Introduction to Sessions

Model Builders on the integrate.ai platform use sessions to train models, generate predictions, and perform other data science work.

The platform supports multiple session types. Regardless of the type, there are several building blocks required to create and run a session in a notebook.

Running a session

To run a session, follow the examples below:

  1. Import your token and instantiate the client (task runner).

from integrate_ai_sdk.api import connect
import os
import json
import pandas as pd

IAI_TOKEN = ""
client = connect(token=IAI_TOKEN)
  1. Specify the model_config and data_config. These paramateres in these two configuration files are specific to the type of session you are running. For details, see the example of the HFL or VFL session type.

  2. Create and start (load) the session.

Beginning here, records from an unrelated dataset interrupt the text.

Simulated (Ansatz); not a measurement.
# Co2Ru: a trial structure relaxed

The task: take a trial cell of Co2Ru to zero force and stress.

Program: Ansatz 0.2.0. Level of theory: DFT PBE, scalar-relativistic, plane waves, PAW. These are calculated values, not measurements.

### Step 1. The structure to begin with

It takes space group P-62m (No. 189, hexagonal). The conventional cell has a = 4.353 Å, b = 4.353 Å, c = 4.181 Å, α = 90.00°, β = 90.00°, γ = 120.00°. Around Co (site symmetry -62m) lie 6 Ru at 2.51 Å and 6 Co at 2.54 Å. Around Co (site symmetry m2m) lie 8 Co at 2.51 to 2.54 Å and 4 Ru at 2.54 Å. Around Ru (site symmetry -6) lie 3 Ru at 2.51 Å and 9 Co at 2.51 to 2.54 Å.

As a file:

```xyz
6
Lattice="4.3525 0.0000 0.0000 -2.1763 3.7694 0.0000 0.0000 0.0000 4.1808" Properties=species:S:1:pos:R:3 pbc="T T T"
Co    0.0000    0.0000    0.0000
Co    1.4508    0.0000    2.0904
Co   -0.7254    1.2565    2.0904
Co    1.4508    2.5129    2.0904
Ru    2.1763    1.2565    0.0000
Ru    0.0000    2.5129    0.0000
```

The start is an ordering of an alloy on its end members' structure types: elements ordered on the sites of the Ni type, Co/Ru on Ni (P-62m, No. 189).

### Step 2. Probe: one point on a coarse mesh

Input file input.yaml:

#Set up the task builder that contains the tasks

from integrate_ai_sdk.taskgroup.taskbuilder.integrate_ai import IntegrateAiTaskBuilder
from integrate_ai_sdk.taskgroup.base import SessionTaskGroup

iai_tb_aws = IntegrateAiTaskBuilder(client=client,task_runner_id="")

#Create the session

hfl_session = client.create_fl_session(         #This is an HFL session example. Specify the name of the session (eg hfl_session)
    name="Testing notebook - HFL",              #Type a name to appear in the workspace UI to help you locate your session
    description="I am testing HFL FFNet session creation with a task runner through a notebook",        #This is a long description that can contain details about your session
    min_num_clients=1,                          #
    num_rounds=2,                               #The number of rounds over which to train the model
    package_name="iai_ffnet",                   #The model package name
    model_config=model_config,                  #The model configuration specified in step 2
    data_config=data_schema                     #The data schema/config specified in step 2
).start()

hfl_session.id                  # Prints the training session ID for reference
  1. Create a task group and specify the dataset names. Each dataset, or train/test dataset pair, is used in a single task.

task_group = (
    SessionTaskGroup(hfl_session)
    .add_task(iai_tb_aws.hfl(
        train_dataset_name="dataset1",  //required 
        test_dataset_name="test_set1",  //required
        batch_size=batch_size,          //optional - specify the batch size
        vcpus=vcpus,                    //optional - specify to override the default vcpus for the server for this task
        memory=memory,))\               //optional - specify to override the default memory for the server for this task
    .add_task(iai_tb_aws.hfl(
        train_dataset_name="dataset2",  //required
        test_dataset_name="test_set2",  //required
        batch_size=batch_size,          //optional - specify the batch size
        vcpus=vcpus,                    //optional - specify to override the default vcpus for the server for this task
        memory=memory,))\               //optional - specify to override the default memory for the server for this task
)

task_group_context = task_group.start()             #Starting the task group starts the training session on the task runner

Each session type has a specific client task configuration. The example here shows only the minimum requirements for an HFL session. Review the details for the session type you are running when you configure your task group.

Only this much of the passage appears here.